By some counts, the average American is exposed to over three thousand advertisements each day. It is not just the number, but the nature of these ads that are different from those in the past. They are more personalized, more insistent, and, somewhat paradoxically, more clandestine. What does it mean to live in a world of non-stop selling? Are consumers adequately equipped to deal with modern marketing’s use of new technologies to surveil our activities, study our brains, and score our social interactions? Are there costs to this fundamental rebalancing of the relationship between advertiser and audience? If so, why hasn’t there been more resistance on the part of lawmakers and the general public?
Adcreep exposes the initiatives that advertisers try to keep hidden. Each chapter in the book describes a new advertising technique and its accompanying social dangers. Advances in neuroscience have become a tool for subconsciously stimulating shoppers’ appetites. Corporate infiltration of schools, state parks, and other civic territories alters the way identities are formed so as to best suit Madison Avenue. A world of non-stop digital surveillance leaves consumers open to blackmail and discrimination. Celebrity advertising on social media creates a false equivalence: the famous possess special VIP tools to manage online disclosures while ordinary citizens must forfeit control of their posts to false friends, hostile outsiders, and data-hungry marketers.

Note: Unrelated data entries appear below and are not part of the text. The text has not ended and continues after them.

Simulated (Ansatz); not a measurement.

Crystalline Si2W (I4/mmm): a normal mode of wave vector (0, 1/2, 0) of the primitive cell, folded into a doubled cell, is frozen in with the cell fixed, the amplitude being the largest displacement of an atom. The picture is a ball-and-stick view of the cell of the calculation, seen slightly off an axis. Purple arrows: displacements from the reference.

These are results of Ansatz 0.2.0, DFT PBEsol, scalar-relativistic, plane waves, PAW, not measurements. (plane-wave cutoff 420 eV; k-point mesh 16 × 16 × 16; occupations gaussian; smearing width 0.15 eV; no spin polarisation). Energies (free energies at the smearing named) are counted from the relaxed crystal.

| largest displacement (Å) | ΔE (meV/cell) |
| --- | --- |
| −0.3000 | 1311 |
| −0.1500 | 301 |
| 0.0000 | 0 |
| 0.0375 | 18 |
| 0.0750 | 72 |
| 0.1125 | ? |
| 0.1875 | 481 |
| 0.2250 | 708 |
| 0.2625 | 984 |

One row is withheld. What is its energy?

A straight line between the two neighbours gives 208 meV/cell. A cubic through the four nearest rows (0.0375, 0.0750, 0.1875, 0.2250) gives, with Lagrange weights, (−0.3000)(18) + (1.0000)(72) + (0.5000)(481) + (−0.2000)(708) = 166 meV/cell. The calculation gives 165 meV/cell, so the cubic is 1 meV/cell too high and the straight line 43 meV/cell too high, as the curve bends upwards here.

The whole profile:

This is a book that should especially appeal to readers with an interest in history. To explain why advertisers have been allowed to proceed with these new selling techniques, it helps to have a historical backdrop in mind.
Past controversies over invasive advertising strategies triggered a series of legal battles, ultimately producing a regulatory framework meant to keep business freedom and consumer protection in balance. The book describes this regulatory framework, and uses historical examples to show how it has dealt over time with a variety of advertising innovations. Disputes over billboard regulation, snake oil salesmen, subliminal advertising, and the use of digital technology to reanimate dead celebrities are all instructive examples. They illustrate how the new advertising techniques of today echo the forbidden techniques of the past.
The book’s ultimate conclusion is that, on a variety of fronts, the legal system is allowing invasive advertising to proceed unchecked. Novel interpretations of the First Amendment, contract law, intellectual property law, and the publicity rights of celebrities all handcuff fledgling efforts to adjust the law to account for commercial innovation.
By the end of the book, readers should be convinced of two things. One is that modern marketing has entered a new, profoundly different era. The other is that, in contrast to the past, lawmakers have done little to safeguard consumers from adcreep.
Given its nearly ubiquitous presence in our lives, advertising is one of the most important economic and social drivers in American society. Yet its sheer ubiquity lulls us into complacency. When no space is off-limits to commercial appeals, we become numb to the ideology of advertising.
That was my experience. I went about my daily life, not really noticing the commercial forces constantly whispering in my ear. Then two things happened.
I was teaching intellectual property and privacy law at a law school. I came to realize that the latest developments in those fields often centered on new advertising technologies. In recent years, companies trying to cement their informational advantages over consumers propelled big changes in First Amendment law, privacy law, and trademark law. These changes benefited businesses, not consumers.
I also had children. To the extent that I thought about the commercials all around me, I thought I could handle them. Sure, sometimes advertisers stretched the truth or appealed to my emotions. I assumed, however, that I, myself, and other consumers could rationally evaluate advertising’s messages, and adequately discount their non-informational aspects.
Then my kids became subject to their own torrent of commercial appeals. Of course, I tried to screen some ads from their field of vision. But advertising in the modern age is inescapable. My kids repeated the messages they heard through the car radio and saw when they rode mass transit. They expressed both interest and annoyance at the constant requests to click on online ads, even when they were using school-approved apps and websites. After this, I became less sanguine about my own capability for resistance, realizing that my best efforts to shield my kids had failed. Over time, relentless product proselytizing takes a toll on anyone, child or adult.
To really appreciate the consequences of advertising’s expansion, we need to understand how the process works. One of the central questions about advertising is its relationship to consumer agency. If advertising simply offers opportunities that consumers are free to accept or reject, then its presence in new spaces becomes less objectionable. If it exercises significant influence over its audiences, then advertising’s spread becomes cause for concern.
So how do the power dynamics of advertising expansion work? The French philosopher Michel Foucault distinguished between disciplinary power and direct punishment. In a historical shift, he argued, authorities moved away from social control through brute force to using techniques that allowed them to govern their subjects without their awareness.
Modern advertising uses these same disciplinary techniques. By monitoring and shaping the expressive content found in particular territories, advertisers project norms for others to follow. They also suggest the “abnormal” behavior audiences should avoid.
Ultimately, advertising’s advance into new territories is a project of governance, meant to monitor, inform, and persuade. Even acknowledging that consumers resist and reconfigure many marketing messages, there is little doubt that advertising shapes our sense of self while masking its own ability to do so.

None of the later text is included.